2 min read

BY SUSAN SALTER REYNOLDS

Los Angeles Times

Ann Joslin Williams’ father, Thomas Williams, was born in Minnesota but grew up in New Hampshire and died there years ago. Almost all of his work is set in New Hampshire, in particular the small fictional town of Leah, in which his best-known novel, “The Hair of Harold Roux,” which shared the National Book Award in 1975, is set. Ann Williams was also raised in New Hampshire. “Down From Cascom Mountain” (Bloomsbury: 325 pp., $25) is her first novel and it is, like the work of her father, steeped in the state’s landscape and sensibility.

The people of New Hampshire are the rootstock of New England individuality. A grain of this grit exists in each one of her characters, despite their apparent vulnerabilities. The main character, Mary, grows up at the foot of the ominous Cascom Mountain.

When Mary was 17 and working with a National Forest Service crew on the mountain, a young man was found dead, a combination of alcohol and hypothermia. His girlfriend, an albino, last seen with him by passing hikers, disappears and becomes part of the local mythology — the ghost girl. The stormy light in New Hampshire permeates the novel.

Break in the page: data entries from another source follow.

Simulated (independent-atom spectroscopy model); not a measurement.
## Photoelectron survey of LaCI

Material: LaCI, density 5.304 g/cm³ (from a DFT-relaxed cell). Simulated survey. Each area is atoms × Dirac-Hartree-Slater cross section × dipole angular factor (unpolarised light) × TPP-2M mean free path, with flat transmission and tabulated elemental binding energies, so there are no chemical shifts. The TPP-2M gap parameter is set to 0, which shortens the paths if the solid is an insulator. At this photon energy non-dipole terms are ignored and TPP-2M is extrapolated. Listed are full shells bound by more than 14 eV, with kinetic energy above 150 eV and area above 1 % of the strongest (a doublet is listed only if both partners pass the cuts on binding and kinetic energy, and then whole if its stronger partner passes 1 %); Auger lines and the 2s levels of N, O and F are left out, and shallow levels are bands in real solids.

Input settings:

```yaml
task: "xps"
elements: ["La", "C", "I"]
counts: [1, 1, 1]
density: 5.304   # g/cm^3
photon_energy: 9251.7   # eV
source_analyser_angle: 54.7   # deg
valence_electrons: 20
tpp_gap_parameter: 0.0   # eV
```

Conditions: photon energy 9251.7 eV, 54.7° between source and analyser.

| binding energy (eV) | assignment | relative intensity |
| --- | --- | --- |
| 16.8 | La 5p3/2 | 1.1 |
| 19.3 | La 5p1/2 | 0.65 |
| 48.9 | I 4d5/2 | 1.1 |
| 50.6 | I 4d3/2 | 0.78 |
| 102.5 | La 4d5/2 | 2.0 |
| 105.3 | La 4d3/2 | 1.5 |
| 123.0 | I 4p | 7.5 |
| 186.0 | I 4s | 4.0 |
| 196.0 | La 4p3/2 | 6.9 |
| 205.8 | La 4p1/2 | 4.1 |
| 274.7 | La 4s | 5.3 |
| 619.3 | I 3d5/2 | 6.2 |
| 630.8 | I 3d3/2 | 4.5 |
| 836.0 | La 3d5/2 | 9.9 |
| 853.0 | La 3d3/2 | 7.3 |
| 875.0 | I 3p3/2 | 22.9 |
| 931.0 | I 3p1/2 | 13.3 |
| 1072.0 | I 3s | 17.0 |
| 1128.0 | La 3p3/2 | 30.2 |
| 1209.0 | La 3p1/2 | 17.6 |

Mary grows up, marries, and brings her husband back to the house at the foot of Cascom Mountain. Shortly after their happy arrival, her husband falls from a ledge and dies. The novel is layered with death.

Ann Williams’ novel contains a smaller world than her father’s novels. She follows her characters’ moods more closely. The reader is deeply invested, caught up in Mary’s grieving. Their stories are made memorable.